The efforts complement an ongoing vigil outside the mansion demanding the governor use his clemency powers to address the disparate racial impact that the state’s prison system has on residents of color. North Carolina governors have broad power to commute sentences and issue pardons but they rarely exercise it, particularly in recent years.
The state’s death row for men is located at Central Prison. Only two of the 135 people on the row in North Carolina are women. More than half are Black; 38% are white.
White people make up more than 70% of state residents, according to the U.S. Census. About 20% of North Carolinians are Black.
Cooper’s own Task Force for Racial Equity in Criminal Justice has noted that the death penalty has a “relationship to white supremacy.” In their report published in 2020 they referenced a presentation given to the group in which Ken Rose, former long-time lawyer with The North Carolina Coalition for Alternatives to the Death Penalty, overlaid a map of executions of Black defendants between 1972 and 2020 and a map showing the lynching of Black victims between 1883 and 1940.
That racist history has been acknowledged by the state courts and legislature, too.
“The same racially oppressive beliefs that fueled segregation manifested themselves through public lynchings, the disproportionate application of the death penalty against African-American defendants, and the exclusion of African-Americans from juries,” then-Chief Justice Cheri Beasley wrote in a 2020 state Supreme Court opinion assessing the constitutionality of a provision of a bill that repealed a 2009 law passed by a previous legislature that, in Beasley’s words, recognized “the egregious legacy of the racially discriminatory application of the death penalty in this state.”

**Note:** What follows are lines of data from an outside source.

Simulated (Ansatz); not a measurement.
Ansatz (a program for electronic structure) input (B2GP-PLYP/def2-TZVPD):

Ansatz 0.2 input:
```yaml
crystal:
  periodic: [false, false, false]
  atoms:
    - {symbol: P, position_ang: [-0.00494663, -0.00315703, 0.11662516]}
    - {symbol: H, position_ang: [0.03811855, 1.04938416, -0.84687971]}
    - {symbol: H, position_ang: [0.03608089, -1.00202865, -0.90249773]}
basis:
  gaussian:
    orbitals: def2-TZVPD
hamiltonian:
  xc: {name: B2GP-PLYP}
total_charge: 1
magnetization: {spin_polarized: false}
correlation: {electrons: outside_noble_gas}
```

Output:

Forty-three people have been executed in North Carolina since 1976, according to the Death Penalty Information Center. Just five clemencies have been granted.
The North Carolina Coalition for Alternatives to the Death Penalty, the organizers for this weekend’s march, convened a monthly working group focused on getting Cooper, a Democrat, to commute death penalty sentences before he leaves office in 2024.
Saturday’s march, which goes from noon to 2 p.m., marks the public launch of that pressure campaign as Cooper’s time in office nears its final two years.
“I really do hope we can relieve North Carolina of the burden of having the death penalty,” Jean Parks, whose sister was murdered in 1975, told NC Policy Watch’s Rob Schofield in a radio interview published this week.